06/12/2026
Do Texas Cities Use Property and Sales Tax to Fund Water and Sewer Departments?
Short answer: In a appropriately operated Texas city, no. Neither property tax nor sales tax should fund the day-to-day operations of the water and sewer department.
The Core Principle: Enterprise Funds
Texas cities almost universally operate water and sewer as an enterprise fund. Under GASB standards, an enterprise fund is designed to be self-supporting through user charges — rates, tap fees, and connection fees — rather than tax dollars. It is meant to operate like a business: revenue from customers covers the cost of service.
General taxes flow into a different lane entirely:
Property tax → the general fund, which covers police, fire, streets, parks, and administration.

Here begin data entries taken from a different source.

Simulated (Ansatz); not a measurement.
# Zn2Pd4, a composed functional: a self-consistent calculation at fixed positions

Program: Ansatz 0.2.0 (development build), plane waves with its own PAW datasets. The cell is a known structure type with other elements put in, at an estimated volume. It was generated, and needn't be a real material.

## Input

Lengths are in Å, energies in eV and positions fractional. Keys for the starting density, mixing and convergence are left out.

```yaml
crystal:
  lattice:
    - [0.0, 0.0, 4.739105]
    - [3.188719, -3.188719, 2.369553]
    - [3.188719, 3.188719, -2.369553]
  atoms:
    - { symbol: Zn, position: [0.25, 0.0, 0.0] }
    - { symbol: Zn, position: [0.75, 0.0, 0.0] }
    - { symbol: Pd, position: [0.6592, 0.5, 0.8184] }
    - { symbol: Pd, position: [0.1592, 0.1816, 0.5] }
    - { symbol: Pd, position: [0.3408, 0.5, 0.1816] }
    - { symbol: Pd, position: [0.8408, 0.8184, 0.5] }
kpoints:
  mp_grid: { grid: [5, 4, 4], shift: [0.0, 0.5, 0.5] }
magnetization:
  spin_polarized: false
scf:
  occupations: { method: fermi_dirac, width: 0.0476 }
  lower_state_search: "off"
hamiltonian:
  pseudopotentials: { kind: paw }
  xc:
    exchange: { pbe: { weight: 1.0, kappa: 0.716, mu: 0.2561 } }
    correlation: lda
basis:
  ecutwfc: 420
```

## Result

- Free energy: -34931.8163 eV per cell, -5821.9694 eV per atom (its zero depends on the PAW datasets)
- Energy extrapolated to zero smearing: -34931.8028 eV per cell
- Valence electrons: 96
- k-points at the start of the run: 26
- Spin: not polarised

City sales tax (general 1%) → also the general fund, same lane as property tax.
The two systems are meant to stay separate. The cleaner the separation, the healthier the utility.
Dedicated Sales Taxes Are Fenced Off Even More Tightly
Texas caps local sales tax at 2% on top of the state's 6.25%. Much of that 2% is legally earmarked and cannot touch water/sewer operations:
Type A / Type B EDC sales tax — restricted by Local Government Code Chapters 501–505.
The Legitimate Crossover Points
There are only a few places where tax dollars can properly intersect with the utility — and all of them are capital, not operating support:
GO or combination (tax-and-revenue) bonds (debt) backed by the ad valorem pledge can fund water/sewer infrastructure. Many small cities use these because they price better than pure revenue bonds. This indirectly puts property tax capacity behind utility capital.
A narrow EDC infrastructure project can fund water/sewer infrastructure as a qualifying project under specific statutory findings; to fund the economic purpose of creating or expanding jobs— but this is a capital project, not a way to keep rates low.
Transfers Often Run the Other Direction
In practice, money frequently flows from the utility to the general fund — as a return on investment, a payment in lieu of taxes (PILOT), or a franchise-equivalent fee. This is legal and common, but it functions like a hidden tax on ratepayers and should be documented and reasonable.
The Practical Takeaway
If the utility cannot cover its own operations, maintenance, debt service, and capital replacement out of rates, that is a rate-setting problem to solve directly — not something to quietly backfill from property or sales tax revenue. When the general fund has to subsidize the utility, it usually means rates are set below the true cost of service.
A genuinely healthy enterprise fund stands on its own.